Being upfront and honest can set the tone for healthy communication.

Being assertive means communicating with others in a direct, honest, and respectful way without sugarcoating your message or being forceful and aggressive. Assertiveness in relationships can foster healthy communication in the following ways:

  • Help your partner better understand your boundaries, needs, and wants
  • Inform others of what you do and don’t like, which will help them understand you better and allow them to better support your needs
  • Allow both partners to be on the same page about a relationship

When someone is proactive, they state what they need or want unambiguously, neutralizing adverse outcomes like defensiveness, cognitive distortion, and misunderstandings.

What Is the Skill of Assertiveness?

When you state your thoughts, needs, or wants clearly and concisely, you are being assertive.

When we assert something to our partner, for example, we say it straightforwardly while also
holding space and consideration for others.

Assertive language is respectful and not overstated. Overstating our point will surely raise
defensiveness while understating it leads to resentment.

Moreover, being assertive is not the same as being aggressive or harsh.

When someone is aggressive or harsh…they may make ultimatums, use force or threaten someone,
can be disrespectful or communicate in a way that is intimidating and hurtful or disrespectful.

While aggressiveness can be one-sided, assertiveness involves respectfully expressing yourself while recognizing the other person has boundaries and rights of their own.

Although society often puts assertiveness into buckets relating to gender, this
is false. Being assertive makes you a real person with real perspectives, opinions, and thoughts. And that is not masculine or feminine but being human.

Assertiveness helps people to:

  • Self-advocate
  • Change from being a victim to being empowered
  • Provide a roadmap to others on their boundaries, needs, wants, and expectations—setting the foundation for healthier relationships.

What Are Examples of Assertive Behavior in a Relationship?

Below are some examples of being assertive in relationships.

  • Stating directly that you want to go out with someone or the kind of relationship you want. By telling a person you want to date them or explaining how serious or open you’d like the
    relationship to be, you can gather the information you’d like from them. Then, whatever the response, you know where things stand, which provides clarity and prevents
    unnecessary anxiety.
  • Calling out when something is bothering you or when you need something from your partner. A challenge that I see is that people wait too long to seek counseling.

There is so much suppression of true feelings, wants, and expectations that someone is usually shocked or seemingly unaware of exactly how the build-up occurred. When you are assertive and able to hear their perspective, you can find a solution that works for both of you.

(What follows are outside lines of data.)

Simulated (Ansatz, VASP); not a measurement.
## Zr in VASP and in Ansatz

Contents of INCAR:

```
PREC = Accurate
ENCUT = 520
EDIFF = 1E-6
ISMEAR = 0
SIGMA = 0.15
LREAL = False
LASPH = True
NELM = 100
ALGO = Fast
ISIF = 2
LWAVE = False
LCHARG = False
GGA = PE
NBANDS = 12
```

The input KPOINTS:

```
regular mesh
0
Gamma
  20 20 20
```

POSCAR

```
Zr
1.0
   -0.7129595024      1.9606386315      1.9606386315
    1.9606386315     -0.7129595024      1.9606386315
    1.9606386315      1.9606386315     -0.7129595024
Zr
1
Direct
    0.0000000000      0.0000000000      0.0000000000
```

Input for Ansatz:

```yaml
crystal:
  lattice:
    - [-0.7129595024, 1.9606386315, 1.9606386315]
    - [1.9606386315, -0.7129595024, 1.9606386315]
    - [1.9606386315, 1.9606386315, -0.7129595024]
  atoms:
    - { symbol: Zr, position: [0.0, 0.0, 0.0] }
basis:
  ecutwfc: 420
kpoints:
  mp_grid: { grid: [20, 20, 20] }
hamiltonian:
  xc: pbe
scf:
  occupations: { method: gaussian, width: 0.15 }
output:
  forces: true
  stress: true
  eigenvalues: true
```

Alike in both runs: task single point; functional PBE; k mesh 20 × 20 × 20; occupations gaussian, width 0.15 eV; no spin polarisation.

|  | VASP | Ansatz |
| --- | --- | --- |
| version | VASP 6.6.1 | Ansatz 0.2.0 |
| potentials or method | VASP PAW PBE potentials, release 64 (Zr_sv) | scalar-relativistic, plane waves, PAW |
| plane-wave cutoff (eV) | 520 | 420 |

  • Having difficult conversations when you have a need that isn’t being met Avoiding topics that bother you about your partner or relationship may feel safe at first but can be detrimental. When we use communication, like passive aggression, we are sidestepping what we mean to say, hoping that our partner will just get it. While we save ourselves the discomfort of being direct, we will likely end up in a negative spiral with our partner. suggests the following ways to navigate difficult conversations:
  • Focus on one topic at a time.
  • Pick the right time to discuss it when you are feeling calm and your partner is feeling receptive.
  • Preface that you will be discussing a sensitive topic, frame it positively, and give examples of what you think might help solve it together.
  • Set ground rules of engagement, and if things become heated, give one another time to self-regulate before re-engaging.
  • Telling your partner what you DO want and not just what you don’t want. While it’s easy to get caught up in pointing out the behaviors of others that you don’t like, clearly communicating actions you would like and appreciate may increase the likelihood of it happening. By telling people what you like when they do it, you can share your appreciation and provide direct and helpful feedback about what you enjoy and would like more of.

Regardless of how long you’ve been in a relationship, no one is a mind reader. When we state the things we do want directly, clearly, and respectfully, it adds positivity to the relationship.

What Are Ways to Become More Assertive?

I recommend the following tips for becoming more assertive.

  • Know your current communication style. We need to know what we do in order to do something different. Once you are clear about what you want to change, set a personal goal to learn more about how to be assertive in relationship.
  • Practice, practice, practice. Assertive communication becomes easier the more you do it. It might feel uncomfortable at first, but the more you learn to flex this muscle, the closer you can get to becoming better at asking for what you want, need, and deserve that will add to your happiness.  Bradden suggested the following ways to practice.
  • Use a journal to track your progress.
  • Schedule time to practice being assertive.
  • Say “no” more often to things you don’t want to do.
  • Express yourself even when it feels uncomfortable.
  • Make a list of phrases that you want to integrate into the assertiveness lexicon and share them with your partner.
  • Increase your ability to withstand discomfort with healthy tension or friction, which may happen when you express yourself assertively.
  • Embrace setting boundaries as an act of self-love and lesson on how others should treat you. In order to be more assertive in our relationships, we must be clear with ourselves about our personal boundaries. Once you can define your boundaries, it becomes easier to assert your need and wants to your partner.
  • Seek out help from a mental health professional who can guide you toward becoming more assertive.

Assertiveness in relationships can help create healthy communication. However, being assertive doesn’t come naturally to everyone, but with practice, there are ways to learn to become more assertive.